“You Are The Only One Who Can Do This Project”

How many times have you heard this at work? It is language that a lot of ambitious professionals love. Especially if the speaker is a boss or supervisor. It can be quite true. However, it often leads to management problems, at the level of project, and, over time, of career. 

If you get this sentence in an email or short conversation, you might well begin planning the project privately. After all, it seems you’ve been authorized and assigned to do so. 

Beware! Especially if you and the boss have only had a little discussion. There are a lot of blanks to fill in; the two of you have yet to get on the same page. Regarding the project, you have different assumptions, perhaps very different, about why it is being done, what is to be made, for what customers, by what team, etc.

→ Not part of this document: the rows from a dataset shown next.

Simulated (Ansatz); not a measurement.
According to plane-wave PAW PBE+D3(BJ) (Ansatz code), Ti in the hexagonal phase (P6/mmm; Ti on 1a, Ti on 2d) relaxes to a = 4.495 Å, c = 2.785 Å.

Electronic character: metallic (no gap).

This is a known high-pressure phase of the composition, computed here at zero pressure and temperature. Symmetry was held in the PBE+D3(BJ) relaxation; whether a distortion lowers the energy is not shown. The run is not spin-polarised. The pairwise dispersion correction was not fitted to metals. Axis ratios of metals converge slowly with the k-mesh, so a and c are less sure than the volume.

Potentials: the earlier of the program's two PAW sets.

In this scenario, any plan that you make privately is likely to be problematic, for any number of reasons. For example, you plural may well have different assumptions about what human resources are available. You singular may then have a more difficult time recruiting a team, especially when you need to introduce both the project and yourself to potential co-workers at the same time. In a worst case scenario, ““You’re the only one who can do this project!” means “You need to do it by yourself”. 

In a more frequent scenario, you and your team do pretty well on the project. And this happens again. And again. As a result, you became the supervisor’s go to “only one who can do this project”. Your company is happy, and your supervisor is happy, perhaps even promoted. 

You are happy too. For a while.

 The career problem is that this can go on for years. As a consultant, project management trainer, and mentor, I have seen this over and over again, especially in medium size firms and outside the private sector.  Often, there is little change in your position, title, or compensation, despite enormous changes in project and operational responsibilities and in required technical and interpersonal skills.  

The good news is that you really can nip these project and career problems in the bud. How? With a little project know-how.  

In this case, it is knowing how to draft –  in a hurry – a very basic project charter. I call it a “mini-charter”. Your mini-charter should address key governance questions about the project and offer answers to all of them.  Answers that you and the boss agree on could then define and model the project which is to be planned by you.

There are six of these questions*. 

  1. For what reason is the project to be done?

  2. What project owners have the resources for it (and can pull the plug)? 

  3. What project team will do the project?

  4. What deliverables will be built?

  5. For what customers?

  6. In what organizational context (of risks, budget, politics, etc?)

Ok?  Back to the real world. When you get that quick call or assignment saying “You’re the only one who can do this project,” here is the response that I would recommend. Be grateful for the chance, but also ask if you can think it over a little bit. Then, quickly draft a mini-charter (since you are the “only one who can do” the project). In your draft, propose answers to the key governance questions implicit in the boss’s request. Draft them in a page or less. Then get back to the boss with it saying, “This is what I am understanding about the project. Is this how you see it? Can you confirm?”

Big picture. The purpose of this mini-charter and conversation is to get on the same page with the requestor, literally, in a document, before more time and resources are spent. If the two of you can’t agree on answers to the governance questions, it is best to find that out right away. That is a very good finding to have. If you can agree, then ask the boss to promulgate the version of the mini-charter that you plural agree on to the team that you singular will need to be working with. Or, to have a kickoff meeting.This will help you to recruit the team, to keep your boss/sponsor engaged positively, and to build relationships with other stakeholders. 

Such a mini-charter competency helps not just there and then, but also long term, given all the project proposals you are likely to be getting. 

QED. A  little project know-how can go a long way.

Of course, more substantial projects will need more than a “mini charter”. For such projects, however, your organization is likely to have guidelines on project initiation, such as those of the Project Management Institute (PMI). Also, supervisors are less likely to conduct project initiation via “You’re the only one who can do this project!”.

*This distillation of project charter elements is very much informed  by the “CATWOE” dimensions of any human activity system, defined by Peter Checkland, as part of his Soft Systems Methodology**. For a fuller, current explanation of project charter elements and role, I’d recommend PMI’s PMBOK® Guide, 8th edition, e.g., Table 4-1, p. 129.  

**Checkland was a kind of mentor to me, for about 40 years. Sadly, he passed away just this month (5/2026).